Q-par Angus Ltd has designed, built and operated ground, sea- and airborne-based radar systems for a variety of national and international government organisations including UK MoD, DTI, DSTL, US DoD, NASA, DSTO as well as academia and industry. Experience of radar systems that operate from HF through to W-band and above, is extensive. Recent radar systems that have been developed include a millimetre wave airfield runway debris avoidance radar.

Environmental radar

A lightweight, ultra-wide band (UWB), polarimetric millimetre wave 94 GHz radar with high resolution, that uses random binary phase coding to provide an all-weather remote measurement capability, is under development by Q-par Angus Ltd for environmental and other short range applications. UWB and random signal W-band radar technologies are combined with polarimetric and super-resolution processing techniques to provide a compact remote sensing capability that is man-portable. An all-weather capability is provided for accurate and high resolution measurement of the physical size, relative distance, bearing, altitude, direction, velocity and classification of stationary and moving objects at ranges of less than 10 km. Attributed information relating to the sensed environment such as local surface features, water depth, terrain topology and object classification is derived from remote millimetre wave radar measurements including polarisation. This will be demonstrated later in 2006 in a proof-of-concept surface mapping mode, with ultra-high resolution at millimetric wavelengths, in a representative environment.

A major threat to global stability is the inevitable change to the Earth’s climate. Average annual temperatures continue to increase and the UK Department of Environment Food and Rural Affairs (DEFRA) reports that the UK may experience wetter winters and drier summers. Extreme sea levels associated with the combined effects of high tides, sea level rise and storms will occur more frequently. These have profound consequences upon the threat to life and economies with wide impact upon assets, changes to natural habitats, political stability, socio-economic and physical boundaries. Uncertainty of the impact of climate change is incorporated into long-term regional, national and international decision-making, and reflected in environmental standards and targets. Our understanding of the complex interaction between the Earth’s surface and the atmosphere is required to be greatly enhanced beyond the current state of the art. An accurate description of local surface features (or topography) and timely monitoring by readily available and affordable means are of fundamental importance for all organisations and authorities that are concerned about the impact of climate change.

An all-weather remote sensing capability is being developed by Q-par Angus Ltd with UK DTI support. UWB and random signal radar (RSR) technology are exploited together with polarisation diversity and super-resolution techniques. This powerful combination results in a lightweight millimetre wave radar that is capable of providing accurate measurements of objects down to less than a few millimetres in size. The radar will remotely sense and consequently resolve very small features. This capability is not found in the usual radars that work at centimetre wavelengths, and uses a new type of millimetre wave source to produce the radio frequency power and highly accurate antennas to form very narrow beams. Importantly, since the wavelength is short the radar is smaller and more compact than conventional radars. It is therefore lightweight and readily man-portable. This distinct advantage eases the logistics of physically positioning large and bulky radar systems to overcome obscuration, shadowing, distortion and interference. Furthermore, this approach directly addresses the dichotomy of how to achieve coverage including foliage penetration (FOPEN), with all-weather remote measurements of fine angular resolution.

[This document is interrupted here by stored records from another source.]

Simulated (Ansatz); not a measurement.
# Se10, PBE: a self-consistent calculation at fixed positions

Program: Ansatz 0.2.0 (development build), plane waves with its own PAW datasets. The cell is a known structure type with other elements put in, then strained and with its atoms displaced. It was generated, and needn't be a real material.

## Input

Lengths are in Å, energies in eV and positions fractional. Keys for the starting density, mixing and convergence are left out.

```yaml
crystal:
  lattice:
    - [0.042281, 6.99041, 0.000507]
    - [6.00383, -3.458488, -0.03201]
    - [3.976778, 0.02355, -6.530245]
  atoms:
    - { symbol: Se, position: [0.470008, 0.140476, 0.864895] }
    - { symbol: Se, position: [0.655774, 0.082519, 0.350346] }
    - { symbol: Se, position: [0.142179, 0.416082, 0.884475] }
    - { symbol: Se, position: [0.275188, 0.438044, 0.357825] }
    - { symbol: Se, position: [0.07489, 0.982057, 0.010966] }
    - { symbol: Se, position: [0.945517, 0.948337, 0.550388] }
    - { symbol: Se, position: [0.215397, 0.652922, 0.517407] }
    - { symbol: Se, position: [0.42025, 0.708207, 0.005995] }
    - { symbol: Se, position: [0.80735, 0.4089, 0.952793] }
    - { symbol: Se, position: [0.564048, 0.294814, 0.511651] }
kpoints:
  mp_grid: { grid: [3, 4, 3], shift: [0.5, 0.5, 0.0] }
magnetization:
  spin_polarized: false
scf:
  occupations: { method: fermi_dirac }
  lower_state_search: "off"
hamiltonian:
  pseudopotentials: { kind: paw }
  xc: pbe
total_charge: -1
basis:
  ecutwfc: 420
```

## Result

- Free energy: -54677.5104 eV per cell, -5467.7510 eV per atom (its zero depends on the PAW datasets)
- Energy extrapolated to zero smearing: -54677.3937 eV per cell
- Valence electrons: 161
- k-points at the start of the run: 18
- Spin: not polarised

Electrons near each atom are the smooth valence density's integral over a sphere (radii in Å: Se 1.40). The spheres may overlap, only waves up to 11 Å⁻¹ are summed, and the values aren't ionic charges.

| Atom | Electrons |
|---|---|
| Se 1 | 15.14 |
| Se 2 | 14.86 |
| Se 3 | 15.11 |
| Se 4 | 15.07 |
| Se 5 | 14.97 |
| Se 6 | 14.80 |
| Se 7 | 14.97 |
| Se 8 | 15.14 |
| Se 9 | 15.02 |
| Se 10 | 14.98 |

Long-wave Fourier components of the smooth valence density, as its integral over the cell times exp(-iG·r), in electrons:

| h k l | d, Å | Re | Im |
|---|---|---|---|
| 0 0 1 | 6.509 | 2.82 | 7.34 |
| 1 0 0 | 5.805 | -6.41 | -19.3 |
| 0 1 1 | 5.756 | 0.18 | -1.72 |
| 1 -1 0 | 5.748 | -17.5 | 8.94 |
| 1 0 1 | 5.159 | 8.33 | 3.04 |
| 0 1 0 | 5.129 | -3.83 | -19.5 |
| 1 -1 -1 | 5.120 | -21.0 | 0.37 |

The resolution of all electromagnetic sensors is largely constrained by the influence of physical aperture and illumination wavelength. The use of HF radar operating between 3 MHz and 30 MHz is well known for its capability for remote wave monitoring of wide areas of sea from ground-based sites. However, the resolution of measured HF radar data is limited by the physical size of antennas. This can be impractical for portable or transportable systems.

The use of microwave technology in conjunction with advanced processing techniques such as Synthetic Aperture Radar (SAR) can improve the basic resolution for airborne and satellite based radar systems. Satellite-based radar (such as TOPEX POSEIDON, Jason, ERS, RA-2 and Envisat), usually at C-band, Ku- and Ka band, has a very wide coverage from in-orbit positions above the Earth and other heavenly bodies. Resolution of better than 5 m azimuth and 10m to 70 m range resolution with an elevation accuracy of about 50cm. However, the time delay between successive data acquisitions as represented by the measurement repeat cycle determined by the satellite orbit can be many weeks. Typically, the entire globe may be covered once every week. This latency is excessively long for local applications such as flood management that typically require high resolution data at specific sites within minutes.

The excess absorption of the atmosphere at operating frequencies above Ka-band precludes the application of SAR techniques in millimetre wave radar upon satellite based platforms. However, these disadvantages can be overcome with ground-based short range millimetre wave radar. This system can be located beneath tree canopies to overcome foliage and vegetation shielding. This lightweight radar may also be readily installed upon air platforms with severe size, weight and power (SWAP) requirements such as UAVs and High Altitude Platforms (HAPS).

Applications

The primary application of this radar is the observation of surface and near-surface movements of water, thereby providing an aid in flood defence planning, possibly warning of flood escalation and deployment of limited and valuable flood defences. Ripples on water surfaces can be resolved by this radar to indicate flow rates, rate of change, flow direction and below-surface features. This capability will aid the management of water resources, drainage, irrigation planning and pollution detection. Pollution in the form of particulate debris, or oils causing changes in surface features, may be detected and monitored. High resolution surface mapping is part of a requirement for environmental monitoring. This has particular application to bathymetry where knowledge of the depth and currents flowing in water is needed in order to predict future trends and to prevent flooding. Other detailed high resolution measurements of ground surface features can provide valuable environmental data. At present such studies may be undertaken using LIDAR, a laser scanning system fitted into an aeroplane. This has a number of disadvantages that include unavailability in all-weather conditions and obscuration, particularly from glint during exposure during strong sunlight. LIDAR is relatively expensive to use and only one system is readily available in the UK. One of the effects of global warming is to cause glaciers to become unstable. Monitoring using lasers can be compromised by fog and snow, whereas this radar system can remotely sense through fog and snow to provide continuous 24-hour monitoring. Further applications include all-weather air surveillance. The UK has very crowded airspace and small GA (General Aviation) airfields cannot generally afford to procure, operate and maintain a radar-based air surveillance capability. The radar system outlined would fill this need and thereby increase safety within the circuit of an airfield. Clearly, requirements in homeland defence for border and restricted area monitoring, and for surveillance in harbours and waterways are further applications of this millimetre wave radar system. The radar system that is described has sufficient high resolution for this work and is portable whilst being relatively affordable.